Racing Road Bikes Are For Everyone, Not Just Professionals; The Trick is Knowing How to Order Yours to Suit How You’ll Ride It
We see the pros on TV out front on a breakaway in the Tour de France, their elbows or forearms resting on their handlebar, back parallel to the ground, fast and aero, pounding out the miles…
Yeah, that looks like it hurts, doesn’t it? I can ride pretty low, even at 50, but I’ve got my limits, folks, and I’ll leave all of the yoga required to get power to the pedals in that position to the professionals. In fact, I set my old Cannondale up years ago with a whopping 6″ drop from the nose of the saddle to the handlebar. It looked awesome… and it was so uncomfortable, I lasted less than twenty miles – and I could barely see up the road with my hands on the hoods! In the drops, I had to cock my head to bend my neck that much! The bike was set up like a pro’s bike. Two sizes too small, seat post pegged, stem long and slammed. I did end up with a pro race bike, with affordable components, but set up more reasonably:
Not exactly parallel, but not bad for an old(er) feller, either. My friends, that’s a true, legit, race bike. Pro riders raced that same type of bike in road races the world over. Sure, their frames were S-Works upgrades with Campy Super Record or Dura Ace components, and vastly better wheels… I didn’t have carbon 50’s on mine back then, but a Venge was a Venge, S-Works or not – excepting a hundred grams or so, and a bit of a stiffer (read that harsher) ride. Most important, I’m comfortable riding in the position shown in the photo above.
The difference between a race bike and any other road bike is they’re setup is a little more aggressive, they’re lighter, and faster… that all sounds good to me.
I am 6’0″ and typically ride a 58 cm frame – IF you go by proper sizing. I didn’t want the extra head tube which would raise the cockpit a little higher and have me a little more upright. When I bought my Venge, therefore, I chose one size smaller, a 56. I was offered a 54 in the same bike/colors, just one size smaller, but I was afraid the fit would have been a little too aggressive.
Cool, yes, but that’s a little too much drop for me. That is a 54 cm standard criterium frame, possibly a 53 going by measurements because it’s a compact frame design (notice the short rear triangle). This is why I stuck with the 56 cm Venge over a 54 – I didn’t want to have a bunch of spacers below my stem to keep the handlebar up… I wanted it to look clean once I had the cockpit where I wanted it:
The difference between a 56 and a 58 cm frame is small. Rather than one 5 mm spacer below the stem on my 56, I’d have none. I’d also have ended up with an 80 or 90 mm stem in lieu of the 110 mm stem I have on my 56.
Now, had I wanted to be a little more upright when I rode, I’d have ordered a 58… and a Roubaix, but when I ordered my Venge, it had more to do with lust at first sight than needing another bike, and I wanted to ride it aggressively, or at least, as aggressively as possible for a middle-aged guy.

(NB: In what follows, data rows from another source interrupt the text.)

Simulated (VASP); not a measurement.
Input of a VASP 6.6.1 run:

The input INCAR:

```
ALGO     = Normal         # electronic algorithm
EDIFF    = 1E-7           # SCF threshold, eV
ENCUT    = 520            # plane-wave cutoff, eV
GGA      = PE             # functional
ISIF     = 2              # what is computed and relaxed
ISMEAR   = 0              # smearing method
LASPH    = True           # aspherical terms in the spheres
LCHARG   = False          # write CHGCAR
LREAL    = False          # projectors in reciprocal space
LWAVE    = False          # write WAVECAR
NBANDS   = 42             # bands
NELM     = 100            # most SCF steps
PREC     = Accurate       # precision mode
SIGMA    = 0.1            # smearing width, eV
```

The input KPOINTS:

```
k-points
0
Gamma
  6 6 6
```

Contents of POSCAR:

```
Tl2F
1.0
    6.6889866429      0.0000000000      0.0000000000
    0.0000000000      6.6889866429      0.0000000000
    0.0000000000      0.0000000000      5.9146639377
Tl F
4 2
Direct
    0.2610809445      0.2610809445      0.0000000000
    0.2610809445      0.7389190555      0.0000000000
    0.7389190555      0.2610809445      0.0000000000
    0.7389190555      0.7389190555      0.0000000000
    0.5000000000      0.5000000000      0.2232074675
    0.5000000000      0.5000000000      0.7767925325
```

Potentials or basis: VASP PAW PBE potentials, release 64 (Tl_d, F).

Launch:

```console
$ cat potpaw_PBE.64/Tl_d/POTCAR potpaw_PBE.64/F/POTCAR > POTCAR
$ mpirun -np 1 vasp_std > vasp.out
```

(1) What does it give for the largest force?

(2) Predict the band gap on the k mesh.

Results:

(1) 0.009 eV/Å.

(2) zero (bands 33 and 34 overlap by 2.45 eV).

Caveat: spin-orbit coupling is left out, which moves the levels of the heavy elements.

My Trek, an older race bike, a 58 cm standard frame, was fantastic. That was the driving force for wanting a 56. See, I knew that the compact Venge frame meant it was easier to fit a bigger rider on a smaller bike – swap out a stem and you’re good… without sacrificing power to the pedals.
To get the drop from the saddle to the handlebar on my Trek, to match the Venge, I had to resort to an inverted 17° stem. The goal, though difficult to nail down, was to set up the Trek as close as I could to the Venge, because the Venge fits like a glove. I think I’ve got it as close as is mechanically feasible at this point – there’s nothing left to change – and it’s exceedingly fun to ride now.
So, to wrap this post up, the key factor in picking a race bike that suits your riding style is frame size. If you don’t know what your range is, I would suggest picking your first bike at a local shop. Just be sure to tell them how you plan on riding so they can help you pick the right size. As an example, though, take a 6’0″ tall guy with 33-1/2″ legs, that’s a 58 with a 172.5 mm crank arm for the industry’s idea of my perfect frame size. If I want to ride in a more aggressive position, I go with a 56. A little more relaxed? A 59 or 60.
Having a race bike that works for you is as simple as that, and with modern advances in wheels and tire width, you don’t have to ride 23 mm tires pumped to 120 psi on a ridiculously stiff rig anymore. Put a 25, 26, or 28 mm tire on a race bike and you’ve got a plush, exceedingly fast rig… just make sure, if you buy used, you know if the bike can fit a 25 mm tire in the first place! I ran into quite a bit of trouble on my Trek in that regard.
Race bikes aren’t just for pros. If you’ve got the cash, they’re for anyone who wants to be fast, and that’s all good.